\[\DeclareMathOperator{\erf}{erf} \DeclareMathOperator{\argmin}{argmin} \newcommand{\R}{\mathbb{R}} \newcommand{\n}{\boldsymbol{n}}\]

Module pyqt_fit.kde

Author:Pierre Barbier de Reuille <pierre.barbierdereuille@gmail.com>

Module implementing kernel-based estimation of density of probability.

Given a kernel \(K\), the density function is estimated from a sampling \(X = \{X_i \in \mathbb{R}^n\}_{i\in\{1,\ldots,m\}}\) as:

\[f(\mathbf{z}) \triangleq \frac{1}{hW} \sum_{i=1}^m \frac{w_i}{\lambda_i} K\left(\frac{X_i-\mathbf{z}}{h\lambda_i}\right)\]\[W = \sum_{i=1}^m w_i\]

where \(h\) is the bandwidth of the kernel, \(w_i\) are the weights of the data points and \(\lambda_i\) are the adaptation factor of the kernel width.

The kernel is a function of \(\mathbb{R}^n\) such that:

\[\begin{split}\begin{array}{rclcl} \idotsint_{\mathbb{R}^n} f(\mathbf{z}) d\mathbf{z} & = & 1 & \Longleftrightarrow & \text{$f$ is a probability}\\ \idotsint_{\mathbb{R}^n} \mathbf{z}f(\mathbf{z}) d\mathbf{z} &=& \mathbf{0} & \Longleftrightarrow & \text{$f$ is centered}\\ \forall \mathbf{u}\in\mathbb{R}^n, \|\mathbf{u}\| = 1\qquad\int_{\mathbb{R}} t^2f(t \mathbf{u}) dt &\approx& 1 & \Longleftrightarrow & \text{The co-variance matrix of $f$ is close to be the identity.} \end{array}\end{split}\]

The constraint on the covariance is only required to provide a uniform meaning for the bandwidth of the kernel.

If the domain of the density estimation is bounded to the interval \([L,U]\), the density is then estimated with:

\[f(x) \triangleq \frac{1}{hW} \sum_{i=1}^n \frac{w_i}{\lambda_i} \hat{K}(x;X,\lambda_i h,L,U)\]

where \(\hat{K}\) is a modified kernel that depends on the exact method used. Currently, only 1D KDE supports bounded domains.

Kernel Density Estimation Methods

class pyqt_fit.kde.KDE1D(xdata, **kwords)[source]

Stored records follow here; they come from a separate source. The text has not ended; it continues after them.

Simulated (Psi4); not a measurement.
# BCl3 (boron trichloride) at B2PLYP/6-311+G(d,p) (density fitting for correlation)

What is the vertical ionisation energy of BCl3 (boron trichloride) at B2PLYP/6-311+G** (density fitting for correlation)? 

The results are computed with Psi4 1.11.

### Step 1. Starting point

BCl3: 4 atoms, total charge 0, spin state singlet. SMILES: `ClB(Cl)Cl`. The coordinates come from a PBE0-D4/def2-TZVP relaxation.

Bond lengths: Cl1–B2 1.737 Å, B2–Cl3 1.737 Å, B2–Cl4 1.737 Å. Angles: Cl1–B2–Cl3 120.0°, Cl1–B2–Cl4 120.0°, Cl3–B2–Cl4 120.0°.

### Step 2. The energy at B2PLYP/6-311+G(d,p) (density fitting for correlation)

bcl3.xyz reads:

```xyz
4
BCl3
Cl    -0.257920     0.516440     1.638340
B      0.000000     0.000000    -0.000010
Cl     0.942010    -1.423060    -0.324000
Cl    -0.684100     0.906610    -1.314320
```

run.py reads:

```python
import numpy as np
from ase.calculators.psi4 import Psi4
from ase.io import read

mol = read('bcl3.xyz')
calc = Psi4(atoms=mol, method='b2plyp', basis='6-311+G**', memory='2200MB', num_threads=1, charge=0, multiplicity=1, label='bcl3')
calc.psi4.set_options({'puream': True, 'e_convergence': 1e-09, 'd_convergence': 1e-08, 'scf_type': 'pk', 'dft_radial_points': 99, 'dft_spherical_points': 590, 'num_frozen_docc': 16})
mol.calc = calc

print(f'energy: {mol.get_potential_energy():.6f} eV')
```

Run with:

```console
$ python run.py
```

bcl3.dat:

Perform a kernel based density estimation in 1D, possibly on a bounded domain \([L,U]\).

Parameters:
  • data (ndarray) – 1D array with the data points
  • kwords (dict) –

    setting attributes at construction time. Any named argument will be equivalent to setting the property after the fact. For example:

    >>> xs = [1,2,3]
    >>> k = KDE1D(xs, lower=0)
    

    will be equivalent to:

    >>> k = KDE1D(xs)
    >>> k.lower = 0
    

The calculation is separated in three parts:

__call__(points, out=None)[source]

This method is an alias for BoundedKDE1D.evaluate()

bandwidth[source]

Bandwidth of the kernel. Can be set either as a fixed value or using a bandwidth calculator, that is a function of signature w(xdata) that returns a single value.

Note

A ndarray with a single value will be converted to a floating point value.

cdf_grid(N=None, cut=None)[source]

Compute the cdf from the lower bound to the points given as argument.

closed[source]

Returns true if the density domain is closed (i.e. lower and upper are both finite)

copy()[source]

Shallow copy of the KDE object

covariance[source]

Covariance of the gaussian kernel. Can be set either as a fixed value or using a bandwidth calculator, that is a function of signature w(xdata) that returns a single value.

Note

A ndarray with a single value will be converted to a floating point value.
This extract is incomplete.